Geoscience and Environment

Return to Background

Pricing Policy

Reading between the lines, it appears that LP DAAC was overwhelmed by requests for free data. The high quality of ASTER data combined with a price of zero was certain to alert the market. Given that the purpose of LP DAAC is to manage the product of an experiment rather than to supply operational data, there was probably no alternative but to suppress excess demand by raising the price dramatically. What is unfortunate is that LP DAAC had to raise the price to the same level as Landsat-7 in one giant step. LP DAAC have missed an opportunity to test the price elasticity of demand for satellite data, specifically for data similar to Landat-7 products. A more structured pricing strategy would have allowed the market to reveal its preferences and its depth. Phasing the price increase would have provided information about the shape of the demand curve. Differential pricing related to the type of product would provide information concerning the value users place on processing.

Suppression of demand for ASTER products is defensible. The same cannot be said for the products of Landsat, a 30-year old program, nor for RADARSAT, nor for some European and Asian data products. Apparently economists in government service and in universities are not involved in providing advice to guide decisions concerning pricing of satellite data products. The probable consequence is that pricing for such data is less technically sophisticated than pricing for toothpaste.

What might a more sophisticated approach entail? First, what is the objective of the pricing policy? What is the price supposed to do? Should the pricing achieve revenue maximization? Recovery of operating costs? Some combination of these two or other objectives? Or should price send a signal via the market to tell data providers what kind of data is wanted and what level of processing is desired? Does a price of zero achieve anything worthwhile? Second, how is the price determined? Ostensibly, some cost figure is divided by some number of datasets to get the "cost per dataset" that forms the basis for present prices. What costs go into the numerator and how are the units in the denominator counted? After allowing for data distributed free, historical reductions in prices of Landat and other datasets could be used to calculate the price elasticity of demand. Does demand increase as the price is reduced? If demand increases, the unit cost must fall. If total revenue increased with a fall in price, this would justify further reduction in price. Third, if production of satellite data must be subsidized, what mechanisms distort the market the least? An example of an alternative mechanism would be reduced-price vouchers for certain consumers. What justification is there for free data, if any?
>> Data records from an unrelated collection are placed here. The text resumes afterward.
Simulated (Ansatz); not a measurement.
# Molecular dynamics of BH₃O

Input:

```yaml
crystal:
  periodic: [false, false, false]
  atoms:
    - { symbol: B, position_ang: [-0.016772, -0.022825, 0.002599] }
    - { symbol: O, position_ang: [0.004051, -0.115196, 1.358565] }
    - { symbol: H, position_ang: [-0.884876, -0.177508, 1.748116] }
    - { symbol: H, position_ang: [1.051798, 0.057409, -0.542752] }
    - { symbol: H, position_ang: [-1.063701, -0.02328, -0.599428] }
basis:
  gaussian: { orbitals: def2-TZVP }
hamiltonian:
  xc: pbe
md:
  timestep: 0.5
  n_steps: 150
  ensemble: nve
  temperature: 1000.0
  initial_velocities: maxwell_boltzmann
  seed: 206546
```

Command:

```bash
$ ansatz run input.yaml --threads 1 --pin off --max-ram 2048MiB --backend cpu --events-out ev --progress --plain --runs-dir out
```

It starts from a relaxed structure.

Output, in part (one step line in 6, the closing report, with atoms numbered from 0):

The issues can be illustrated by analogy with a capital intensive project like a bridge. After construction, the numbers used to justify the project become irrelevant. Net-revenue maximization becomes the major objective for pricing. What counts is cash flow. The reason is this: the cost of investment for constructiing the bridge is very large in relation to the cost of operating the bridge. Moreover, once the bridge has been built the construction cost is a sunk cost: the owner cannot get his money back except by taking in the cash flow or selling the right to the cash flow. For a bridge, cash flow equals the amount of toll fees less the cost of operations. And the cost of operations is what the owner would save by closing the bridge. The operator of the bridge needs to discover what price structure for traffic will maximize the net-revenue (revenue less operating costs). Clearly, a price of zero will maximize traffic, but not net-revenue. At some high price no traffic at all will use the bridge. Between these extremes there is a revenue maximizing price, structured for various classes of users, say cars and trucks of various sizes. Because operating costs are not closely related to the volume of traffic, the net-revenue maximizing price will be not much higher than the revenue maximizing price. If demand is elastic with respect to price, bridge operators will want to keep prices low; if demand is not elastic with respect to price, they will want to raise prices. The traffic determines the price. Otherwise, how would anyone ever know when there are enough bridges or what kind of bridges are needed or where they should be located? To stimulate demand, bridge owners might sell reduced-price vouchers to specific classes of users, such as pensioners who might otherwise avoid using the bridge. If required to provide free use of the bridge to police, military, and other government vehicles, the owners would nevertheless maintain proper bookkeeping to sustain claims for public funding for additional operating costs. This hypothetical bridge owner must contend with many factors that satellite and remote-sensing device owners must also consider. One thing the bridge owner knows for sure is that suppressing demand by high prices is not the way to operate a bridge.

The thrust of this argument is not necessarily that satellite data should be sold at the revenue-maximizing price, though that might prove to be optimal depending on the objectives. The point is merely that the kind of thinking required to work out a sound policy for pricing satellite data is different from the kind of thinking needed to run a government agency, to design a remote-sensing package, to rocket a instrument into space, or to use the data once it is downloaded. The approach needed is different even from that of the commercial data-vendor who is compelled to focus on his own profit or switch to another business.

The issue is this: after the taxpayer has paid for the rockets and the satellite, and while he is funding the data processing and distribution, how can she be certain the data actually flows to users in optimal quantities and that the data provided is the data that users actually want? Note that this hypothetical taxpayer does not ask why the users want the data any more than she asks why travellers want to cross the bridge. Our hypothetical taxpayer wants reassurance that satellite remote-sensing is in some way driven by wants and needs rather than by technology.

Satellite data is accumulating at an ever increasing rate in all countries supporting remote-sensing programs. If the hypothetical taxpayer were also a retailer she would ask, how much of this product is being moved? How does it pay its storage costs? While accepting that many questions of satellite data supply and demand cannot be resolved by considerations of markets and pricing mechanisms, we ought also to consider if remote-sensing is now overly driven by technology, and if so, will such an approach be viable over the long-term. At the very least, we should be certain that pricing mechanisms do not suppress demand, as this author believes. Using price deliberately or unintentionally to suppress demand for satellite data products would place the future of the whole satellite remote-sensing enterprise in jeopardy.